Block's Cash App has officially begun rolling out USDC stablecoin payments to its nearly 60 million monthly users. The feature went live today for roughly 25% of the platform's user base, with full availability expected by the end of the week.
The rollout covers four blockchain networks: Solana, Ethereum, Polygon, and Arbitrum. Users can now send USDC from their Cash App wallet to external wallets on any of the supported chains, and incoming USDC is automatically converted into a dollar balance within the app. No separate transfer fee applies, at least for now.
The launch carries some ideological weight. Jack Dorsey, Block's CEO and longtime Bitcoin maximalist, spent years positioning Cash App as a Bitcoin-first platform. He built out Bitcoin trading, backed mining hardware development, and integrated Lightning Network support for Square merchants globally. Stablecoins were not part of that vision.
That changed, grudgingly. In March, Dorsey publicly acknowledged the shift. "I don't like that we're going to support stablecoins but our customers want to use them," he said. "I don't think it's wise to go from one gatekeeper to another." The comment was candid in a way that's rare for major fintech announcements, and it framed the product addition less as strategic enthusiasm and more as a concession to market demand.
Block first hinted at the feature on the Cash App website late last year, describing stablecoins strictly as a payments mechanism rather than an investment tool. But that early hint has carried through to the live product.
Solana started as the sole chain involved with Cash App. Back in November 2025, Solana confirmed its involvement after sharing a demo by Circle's Jeremy Allaire showcasing a USDC transfer on the network. The choice made sense: Solana transactions typically cost under a cent and settle in under a second, conditions well-suited for the kind of peer-to-peer and remittance use cases Cash App serves.
But Block's Miles Suter framed the company's stance as "chain- and coin-agnostic" from the beginning. Solana was a starting point, not a commitment. The live rollout now includes Ethereum, Polygon, and Arbitrum alongside Solana, giving users flexibility across networks with different cost and speed profiles. Ethereum's gas fees can still spike during congestion, which is precisely why Layer 2 options like Arbitrum and Polygon matter.
The multi-chain approach also future-proofs the integration somewhat. If one network faces congestion or reliability issues at scale, users and the platform aren't locked in.

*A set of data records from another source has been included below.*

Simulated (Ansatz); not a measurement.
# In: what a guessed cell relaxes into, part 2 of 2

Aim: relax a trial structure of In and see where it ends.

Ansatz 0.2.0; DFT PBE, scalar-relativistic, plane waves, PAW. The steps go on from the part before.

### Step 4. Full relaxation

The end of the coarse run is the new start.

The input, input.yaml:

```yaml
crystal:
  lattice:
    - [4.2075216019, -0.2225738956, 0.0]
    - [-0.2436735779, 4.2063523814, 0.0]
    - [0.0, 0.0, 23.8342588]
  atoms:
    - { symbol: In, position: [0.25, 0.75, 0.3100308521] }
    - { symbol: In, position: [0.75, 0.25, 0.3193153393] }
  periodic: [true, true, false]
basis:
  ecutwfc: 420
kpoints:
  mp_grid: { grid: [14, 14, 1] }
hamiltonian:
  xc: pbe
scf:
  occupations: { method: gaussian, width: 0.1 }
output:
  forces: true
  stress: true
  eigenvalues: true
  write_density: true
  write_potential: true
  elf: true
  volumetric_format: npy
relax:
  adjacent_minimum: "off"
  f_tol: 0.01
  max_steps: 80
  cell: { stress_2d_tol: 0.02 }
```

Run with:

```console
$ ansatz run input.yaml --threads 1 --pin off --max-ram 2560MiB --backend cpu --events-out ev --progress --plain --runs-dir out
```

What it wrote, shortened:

Cash App is not positioning this as a DeFi on-ramp. The feature comes with meaningful restrictions. Sending is capped at $2,000 per day and $5,000 per week; receiving tops out at $10,000 weekly. The service is currently unavailable in New York and on sponsored accounts. Identity verification is required.
Perhaps most importantly, the app warns users that blockchain transactions are irreversible. Funds sent to a wrong address or unsupported network are gone permanently. That's a steep hill to climb for a consumer platform serving tens of millions of people who may be encountering on-chain transfers for the first time.
Cash App's move lands against a backdrop of surging stablecoin adoption. As of this week, the total market value of stablecoins has hit a record $322 billion, exceeding the foreign exchange reserves of 95 nations, including the UK and Canada. USDC, issued by Circle, is the second-largest stablecoin and already sees over $14 billion in liquidity on Solana alone.
Western Union launched Solana-based remittances in the first half of 2026. Stripe has added USDC support across multiple chains. Visa has integrated Solana for stablecoin settlements. The regulatory picture has also clarified somewhat, with the GENIUS Act signed in July 2025 establishing a clearer federal framework for stablecoin issuance.
Taken together, this feels less like a novelty launch and more like a platform making its peace with where consumer payments are heading. Dorsey may not love it, but the product is live, the networks are there, and 60 million people now have a relatively frictionless path to on-chain dollar transfers whether they know what a blockchain is or not.